Education Change Management
Strategy #1 for Building Organizational Leadership Capacity to Support Change
The first suggested strategy for building organizational leadership capacity to support organizational change is to appoint supervisors to receive advanced training in the areas of proposed change to enable them to facilitate effective change within their respective working units or groups. This particular strategy is helpful because unit supervisors can foresee potential difficulties and task-specific challenges potentially associated with change that are unique to or especially relevant to the responsibilities of their subordinates and their teams (MacDonald, 2007).
More specifically, the organizational layout of this strategy would consist of identifying the appropriate individuals within different operational components of the organization to ensure that every distinct working group receives the benefit of leadership from supervisors with intimate knowledge and understanding of the responsibilities of the group. Meanwhile, the informal elements of this approach might include impromptu solicitation of questions, concerns, and potential problems that individual employees might anticipate in connection with the proposed changes. Ideally, individual employees should be encouraged by supervisors to voice any questions or concerns so that supervisors can provide guidance as well as bring potential issues to the attention of management, such as where specialists recognize specific potential conflicts that might escape the attention of others outside of the working group.

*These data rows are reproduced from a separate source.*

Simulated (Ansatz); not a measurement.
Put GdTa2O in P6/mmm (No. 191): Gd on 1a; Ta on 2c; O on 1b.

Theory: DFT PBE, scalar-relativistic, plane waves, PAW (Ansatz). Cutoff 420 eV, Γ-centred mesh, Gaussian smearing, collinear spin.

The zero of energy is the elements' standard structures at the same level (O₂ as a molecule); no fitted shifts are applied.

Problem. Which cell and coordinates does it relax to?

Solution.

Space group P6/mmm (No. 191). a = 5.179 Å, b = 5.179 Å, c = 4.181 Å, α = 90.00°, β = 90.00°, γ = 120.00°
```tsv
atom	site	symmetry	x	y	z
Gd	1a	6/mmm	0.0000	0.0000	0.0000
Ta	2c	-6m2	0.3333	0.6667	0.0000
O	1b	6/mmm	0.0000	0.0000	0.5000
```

One possible challenge in implementing this particular approach is that it presumes the pre-existence of a good, functional, and communicative relationship between supervisors and their subordinates. While it might be easily and effectively implemented in some groups, it could present difficulties in other groups in which there are strained relationships or trust issues between subordinates and their supervisors.
Strategy #2 for Building Organizational Leadership Capacity to Support Change
The second suggested strategy for building organizational leadership capacity to support organizational change is for management to schedule presentations well in advance of the implementation of the proposed changes designed to raise awareness about mental models and mindsets, particularly in relation to areas pertaining to the anticipated changes. This particular strategy is helpful because mental models and mindsets typically present barriers to effective change implementation by virtue of their tacit or unconscious nature and the degree to which they are responsible for biases and expectations that may conflict with the proposed changes (Duffy, 2009).